Data center demand response is a solution to a problem that is just recently emerging: Today’s energy system is undergoing major transformations due to the increasing shares of intermittent renewable power sources as solar and wind. As the power grid physically requires balancing power feed-in and power draw at all times, traditionally, power generation plants with short ramp-up times were activated to avoid grid imbalances. Additionally, so-called demand response schemes may incentivize power consumers to manipulate their planned power profile in order to activate hidden sources of flexibility. The data center industry has been identified as a suitable candidate for demand response as it is continuously growing and relies on highly automated processes.

The presented thesis exceeds the related work by creating a framework for modeling data center demand response on a high level of abstraction that allows subsuming a great variety of specific models. Based on a generic architecture of demand response enabled data centers this is formalized through a micro-economics inspired optimization framework that generates technical power flex functions and an associated cost and market skeleton.
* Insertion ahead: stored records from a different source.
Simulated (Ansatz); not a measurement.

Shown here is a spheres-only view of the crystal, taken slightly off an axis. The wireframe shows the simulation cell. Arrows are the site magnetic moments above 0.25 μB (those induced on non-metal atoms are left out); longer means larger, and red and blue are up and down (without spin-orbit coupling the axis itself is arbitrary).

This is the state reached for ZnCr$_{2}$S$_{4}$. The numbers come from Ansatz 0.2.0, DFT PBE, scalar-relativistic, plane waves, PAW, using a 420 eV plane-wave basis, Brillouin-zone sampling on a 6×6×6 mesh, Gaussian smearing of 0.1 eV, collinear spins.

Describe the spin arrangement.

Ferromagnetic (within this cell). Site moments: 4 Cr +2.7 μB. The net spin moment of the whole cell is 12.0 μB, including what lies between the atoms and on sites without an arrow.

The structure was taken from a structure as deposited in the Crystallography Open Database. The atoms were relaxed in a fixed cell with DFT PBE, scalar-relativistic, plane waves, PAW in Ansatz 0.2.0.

This is evaluated through a simulation based on 2014 data from a real HPC data center in Germany, implementing two power management strategies, namely temporal workload shifting and manipulating the CPU frequency. The flexibility extracted is then monetized on two German electricity markets. As a result, in 2014 this data center would have achieved the largest benefit by changing from static electricity pricing to dynamic EPEX prices without changing their power profile. Through demand response they might have created an additional gross benefit of 4% of the power bill on the secondary reserve market. In a sensitivity analysis, however, it could be shown that these results are largely dependent on specific parameters as service level agreements and job heterogeneity. The results show that even though concrete simulations can evaluate demand response activities of individual data centers, the proposed modeling framework helps to understand their relevance from a system-wide viewpoint.